From the ‘Desktop/Server Support Parity‘ files:
One of the strange things about Canonical’s Long Term Support (LTS) releases has always been the disparity between the length of support on the desktop vs. the server. LTS releases today provide 5 yrs of support on the server and 3 on the desktop, but that’s going to change with the 12.04 release.
It’s a long time coming, in my view and I’m shocked that it has taken Canonical this long to figure this out.
In contrast with other enterprise Linux vendors though, Canonical still lags far behind in terms of support length. Both Red Hat and SUSE offer as much as 10 years of support for their enterprise releases. While 10 years is likely not necessary for desktop support, it is for mission critical infrastructure, where hardware refreshes are less frequent.
While Canonical is now extending desktop support to meet enterprise needs, they’re also re-aligning their business as well. Chris Kenyon is set to be the new leader of a combined Sales and Business Development team, that brings together sales support teams of OEM and Corporate Services.
In addition to sales, Canonical is now also creating a unified Professional and Engineering Services team, which is also something that is long overdue.
“The synergy that can be harnessed through the shared learning and execution within these support and engineering teams will make Canonical more efficient and adroit in resolving the knotty issues our partners and customers face from the desktop to the cloud,” Canonical CEO Jane Silver wrote in a blog post.
All told, what all these changes mean to me is that Canonical is recognizing that it needs to get even more serious about how it handles enterprise customers. Re-alignments only happen because there is a driving factor behind them. In this case, I suspect that factor is pure economics. Having a more streamlined operation for sales and support is both more efficient and likely more profitable.

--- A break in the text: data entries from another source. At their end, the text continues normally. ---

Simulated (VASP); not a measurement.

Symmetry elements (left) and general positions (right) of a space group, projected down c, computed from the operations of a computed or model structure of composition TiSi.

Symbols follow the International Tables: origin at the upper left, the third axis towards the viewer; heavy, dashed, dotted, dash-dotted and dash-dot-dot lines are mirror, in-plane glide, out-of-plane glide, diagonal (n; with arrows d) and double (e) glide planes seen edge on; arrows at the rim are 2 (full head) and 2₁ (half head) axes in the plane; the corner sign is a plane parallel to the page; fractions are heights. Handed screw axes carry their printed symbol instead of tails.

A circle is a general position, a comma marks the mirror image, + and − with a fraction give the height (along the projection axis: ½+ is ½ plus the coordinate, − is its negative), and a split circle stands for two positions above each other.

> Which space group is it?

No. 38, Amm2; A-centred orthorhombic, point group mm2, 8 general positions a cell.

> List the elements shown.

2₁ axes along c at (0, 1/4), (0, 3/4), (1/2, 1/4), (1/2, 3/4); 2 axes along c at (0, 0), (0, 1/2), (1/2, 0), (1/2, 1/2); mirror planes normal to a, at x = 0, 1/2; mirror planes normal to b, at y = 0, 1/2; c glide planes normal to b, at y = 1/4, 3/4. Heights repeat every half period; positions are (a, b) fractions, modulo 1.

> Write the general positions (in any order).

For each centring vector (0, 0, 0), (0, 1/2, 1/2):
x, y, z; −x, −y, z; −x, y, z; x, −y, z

What’s also interesting to me is that I don’t see the title of CTO, which had been held by Matt Zimmerman as having been directly replaced. That said, Shuttleworth is still leading technical strategy and Rick Spencer leads the engineering team (but he doesn’t officially hold the CTO title AFAIK).
I suspect that there will be even more changes within the ranks of Canonical before the 12.04 release. Building an enterprise OS platform company is no easy task.